Sundance Review: SORRY TO BOTHER YOU Is Weird, Hilarious & Brilliant

Giant horse-man dong coming at you.

If you’re going to make an absurd satire about the horrors of white corporate America, why hold back? Sorry to Bother You doesn’t know either, and as a result I’ll be shocked if it’s not one of the best comedies of the year.

The great Lakeith Stanfield stars as Cash, a hapless youngster living with his artist girlfriend Detroit (the equally great Tessa Thompson) in his uncle’s (holy shit, Terry Crews!) garage. Crash gets a telemarketing job and after some advice from Danny Glover (seriously, this movie is amazing), discovers great success by adopting a “white” voice (would it surprise you at this point to learn the white voice is provided by David Cross?) when speaking to customers.

I imagine most descriptions for the film stop there, which makes sense because it’s interesting and would be plot enough for most films. But that’s just the beginning of Sorry to Bother You’s pointed insanity. The film is a comedy tour de force. Virtually every scene contains something creative and unique and hilarious, even into the third act when most absurdist comedies get weighed down by plot. At the same time, the film really does have crucial things to say and manages to make us care about the character relationships, regardless of how far from reality it charges. 

And it charges pretty far. From Tessa Thompson poorly twirling a sign that reads “sign”, to Tessa Thompson’s amazing earrings, to Tessa Thompson’s bizarre art show, Sorry to Bother You takes place in a greatly exaggerated version of our reality to help make its points. By the time we get to a slave army of horse-men, you’re more or less acclimated to its world. 

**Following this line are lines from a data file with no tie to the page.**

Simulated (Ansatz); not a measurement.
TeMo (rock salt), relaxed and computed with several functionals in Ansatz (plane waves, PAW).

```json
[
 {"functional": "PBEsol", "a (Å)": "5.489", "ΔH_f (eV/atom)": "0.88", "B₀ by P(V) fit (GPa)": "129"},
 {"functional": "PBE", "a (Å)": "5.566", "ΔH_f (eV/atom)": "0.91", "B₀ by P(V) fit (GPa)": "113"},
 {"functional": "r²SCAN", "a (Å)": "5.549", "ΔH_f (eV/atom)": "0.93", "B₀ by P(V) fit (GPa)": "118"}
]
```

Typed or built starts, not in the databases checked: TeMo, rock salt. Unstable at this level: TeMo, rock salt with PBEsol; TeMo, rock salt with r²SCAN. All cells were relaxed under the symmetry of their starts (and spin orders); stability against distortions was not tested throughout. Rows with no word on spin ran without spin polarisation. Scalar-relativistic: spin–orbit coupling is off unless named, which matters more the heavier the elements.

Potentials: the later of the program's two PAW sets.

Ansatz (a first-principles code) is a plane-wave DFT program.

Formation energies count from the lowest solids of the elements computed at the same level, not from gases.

Even with all the amazing actors involved (Christ, I haven’t even mentioned how perfect Armie Hammer is in this), the real star of Sorry to Bother You is writer and director Boots Riley. I can hardly fathom a first-time director coming out with something this smart, inventive and confident, making it look easy to achieve a Mike Judge-level satire about race and capitalism right off the bat like this. Boots Riley is definitely a new director to keep an eye on.

There is just so much movie here. For some it may be too much. But in the same secretly sarcastic way most telemarketers say the phrase, the title of this one is particularly apt.